It was a little over a year ago that we first heard the two 3-word phrases that have been on the lips of many people in the hockey world ever since - American Development Model (better known as the ADM) and High Performance Clubs (also more commonly referred to as the HPC).
At first there was a great deal of confusion and a considerable amount of angst from those who immediately perceived the new concepts as restrictive in nature, potentially robbing their child of an opportunity. To do what, they really weren’t sure. But if there was going to be a change, in their minds it certainly wasn’t going to be for the better for their hockey player.

Others instantly proclaimed the ADM concept to be the best thing since the goalie mask. The game was going to be revolutionized, with elite American players to be produced in record numbers.

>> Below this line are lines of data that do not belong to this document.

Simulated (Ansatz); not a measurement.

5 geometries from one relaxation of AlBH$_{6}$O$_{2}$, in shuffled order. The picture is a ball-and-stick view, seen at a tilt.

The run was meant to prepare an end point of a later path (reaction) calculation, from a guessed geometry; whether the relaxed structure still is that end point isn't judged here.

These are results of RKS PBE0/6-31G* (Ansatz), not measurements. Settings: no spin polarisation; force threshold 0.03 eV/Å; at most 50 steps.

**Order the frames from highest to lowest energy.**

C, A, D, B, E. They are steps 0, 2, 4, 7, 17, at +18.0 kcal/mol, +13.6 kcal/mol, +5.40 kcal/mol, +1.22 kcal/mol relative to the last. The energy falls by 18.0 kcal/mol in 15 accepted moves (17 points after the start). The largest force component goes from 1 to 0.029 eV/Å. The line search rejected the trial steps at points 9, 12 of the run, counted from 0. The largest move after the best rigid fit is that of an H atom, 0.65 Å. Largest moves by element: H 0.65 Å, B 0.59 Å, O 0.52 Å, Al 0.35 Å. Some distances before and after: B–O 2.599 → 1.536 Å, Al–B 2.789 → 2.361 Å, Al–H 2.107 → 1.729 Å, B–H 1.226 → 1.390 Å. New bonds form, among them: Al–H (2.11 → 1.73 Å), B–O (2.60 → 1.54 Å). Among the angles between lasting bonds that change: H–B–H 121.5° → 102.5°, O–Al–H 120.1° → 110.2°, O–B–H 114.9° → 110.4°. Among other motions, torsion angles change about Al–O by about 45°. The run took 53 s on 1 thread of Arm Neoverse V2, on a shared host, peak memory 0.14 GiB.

Here in Michigan there was extensive prognostication and debate over which programs would be anointed with the High Performance Club seal of approval, instantly making them the odds on favorites to attract all of the best players in the area to their teams. Plans began to be made, alliances were formed and the wheels of change started to roll forward.

Taking shape
Questions? There were plenty of those. There still are. Over a year later. But there are also a lot more answers now than there were this time last year as well. USA Hockey staffers have crisscrossed the country making countless presentations detailing the research, thought and science behind the concept. Program Managers have been hired and assigned to sections of the country to continue to spread the message. Plans have begun to be unveiled. The structure is starting to take shape.

I have heard the presentations several times and they are thorough and impressive. Yet, it probably wouldn’t hurt me to hear it a few more times. Might be age, might be too many concussions. But I do understand the thought process. The child development research is clear to me. It all makes complete sense. I have lived it and seen it over and over again and again in the forty some years that I have been involved in hockey.

As a parent and coach I have also witnessed the results of a similar philosophy utilized in youth soccer. It makes sense. It works in soccer.

Change is never easy. It is much more difficult when one believes that they are losing out in the change, going backward. Resistance to change is guaranteed. People need proof. People want results. But results take time.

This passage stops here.